The case against Christopher Saridakis, 45, is also notable because it marks the first time the U.S. Securities and Exchange Commission reached a so-called “non-prosecution” agreement with an individual, an unnamed trader who it said provided “early, extraordinary and unconditional” cooperation.
Federal prosecutors in Philadelphia charged Saridakis, who led the marketing solutions division of GSI Commerce Inc, in a so-called criminal information with securities fraud for leaking material nonpublic information in March 2011 about eBay’s plan to buy his company.
Investigators said the resident of Greenville, Delaware, encouraged two relatives and two friends to trade on his tips, leading to more than $300,000 of illegal profits.
GSI shares rose nearly 51 percent on March 28, 2011, after eBay, the online retailer, announced its $1.96 billion purchase of the King of Prussia, Pennsylvania-based company.

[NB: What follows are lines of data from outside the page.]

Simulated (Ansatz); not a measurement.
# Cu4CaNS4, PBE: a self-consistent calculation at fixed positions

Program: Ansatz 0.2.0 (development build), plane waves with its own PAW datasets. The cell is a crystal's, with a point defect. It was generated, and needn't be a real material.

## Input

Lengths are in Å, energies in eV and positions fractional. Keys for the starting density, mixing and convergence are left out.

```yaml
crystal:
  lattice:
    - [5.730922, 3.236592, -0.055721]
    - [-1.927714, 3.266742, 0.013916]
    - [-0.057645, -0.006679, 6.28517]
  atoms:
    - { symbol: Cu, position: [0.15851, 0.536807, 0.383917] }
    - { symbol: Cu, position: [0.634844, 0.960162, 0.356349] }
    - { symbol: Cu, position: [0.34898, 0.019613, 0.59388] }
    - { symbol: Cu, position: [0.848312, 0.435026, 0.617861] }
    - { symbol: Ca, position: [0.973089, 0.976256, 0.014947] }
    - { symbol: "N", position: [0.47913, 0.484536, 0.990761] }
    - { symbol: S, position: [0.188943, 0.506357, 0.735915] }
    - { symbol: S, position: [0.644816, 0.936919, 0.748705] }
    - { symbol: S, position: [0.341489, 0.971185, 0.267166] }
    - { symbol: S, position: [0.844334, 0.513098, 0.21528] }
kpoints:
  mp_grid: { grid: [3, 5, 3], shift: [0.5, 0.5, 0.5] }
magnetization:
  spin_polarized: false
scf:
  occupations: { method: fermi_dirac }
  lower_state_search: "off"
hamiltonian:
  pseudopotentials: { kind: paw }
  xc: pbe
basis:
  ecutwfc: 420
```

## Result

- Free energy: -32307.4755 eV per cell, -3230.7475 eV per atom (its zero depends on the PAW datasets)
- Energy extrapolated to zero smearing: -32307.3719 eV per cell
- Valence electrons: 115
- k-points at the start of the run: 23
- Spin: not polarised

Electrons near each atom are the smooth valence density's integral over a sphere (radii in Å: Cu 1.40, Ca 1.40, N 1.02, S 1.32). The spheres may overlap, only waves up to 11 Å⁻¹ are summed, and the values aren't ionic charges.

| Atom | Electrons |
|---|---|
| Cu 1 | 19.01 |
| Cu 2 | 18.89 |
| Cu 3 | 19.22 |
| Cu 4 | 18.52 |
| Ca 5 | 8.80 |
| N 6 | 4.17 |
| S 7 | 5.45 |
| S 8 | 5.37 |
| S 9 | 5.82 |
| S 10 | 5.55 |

The SEC said Saridakis agreed to pay $664,822 and accept an officer and director ban to settle its charges. The cooperating defendant and five other people agreed to pay more than $490,000 to settle related SEC charges. Three of these defendants got lessened penalties because they cooperated with the regulator.
Cooperation yields benefits
The U.S. Department of Justice has long used deferred prosecution and non-prosecution agreements to encourage and reward cooperation in criminal investigations, and the SEC in January 2010 said it would also use them in its civil probes. “Although Saridakis’ tips spun a web of illegal trading, some of the downstream tippees substantially assisted in our investigation while others hindered it,” Andrew Ceresney, head of the SEC’s enforcement division, said in a statement.
“The reduction in penalties for those tippees who assisted us, together with the non-prosecution agreement for one of the traders, demonstrate the benefits of cooperating with our investigations,” he added. “The increased penalties for others highlight the risks of impeding our work.”
Saridakis could face up to 20 years in prison and a $5 million fine if convicted in the criminal case, prosecutors said.
Richard Zack, a partner at Pepper Hamilton representing Saridakis, said: “Chris accepts full responsibility for his conduct in this matter, and has done everything he can to make the situation right. He will continue to do so. He deeply regrets the effect of his mistake on his family and friends.”
According to the SEC, Saridakis tipped his friends Jules Gardner, a retired marketing executive, and Suken Shah, a doctor, about the eBay acquisition.
It said Shah then passed the tip to his brother and fellow doctor Shimul Shah, who in turn tipped the individual who entered the non-prosecution agreement.
According to the SEC, Saridakis and Gardner exchanged 23 text messages about the takeover on the night of March 20, 2011, eight days before the transaction was announced.
“Do you own our shares?” Saridakis allegedly messaged.
“No, but it’s cheap,” Gardner responded.
“You should. Soon.”
“Tomorrow AM under $20.”
The other settling traders were Oded Gabay, a hairdresser who learned of the proposed acquisition from a different source, and Aharon Yehuda, who operated a diamond business and had been tipped by Gabay, the SEC said.
Gardner lives in Villanova, Pennsylvania; Suken Shah in Wilmington, Delaware; Shimul Shah in Cincinnati; and Gabay and Yehuda in New York, the SEC said. Gardner and Gabay received lessened penalties because they cooperated, it added.
Mark Jay Krum, a partner at Diamond McCarthy who is representing Gardner, said his client is cooperating in an ongoing investigation with the U.S. government.
Lawyers for the remaining defendants did not immediately respond to emails seeking comment.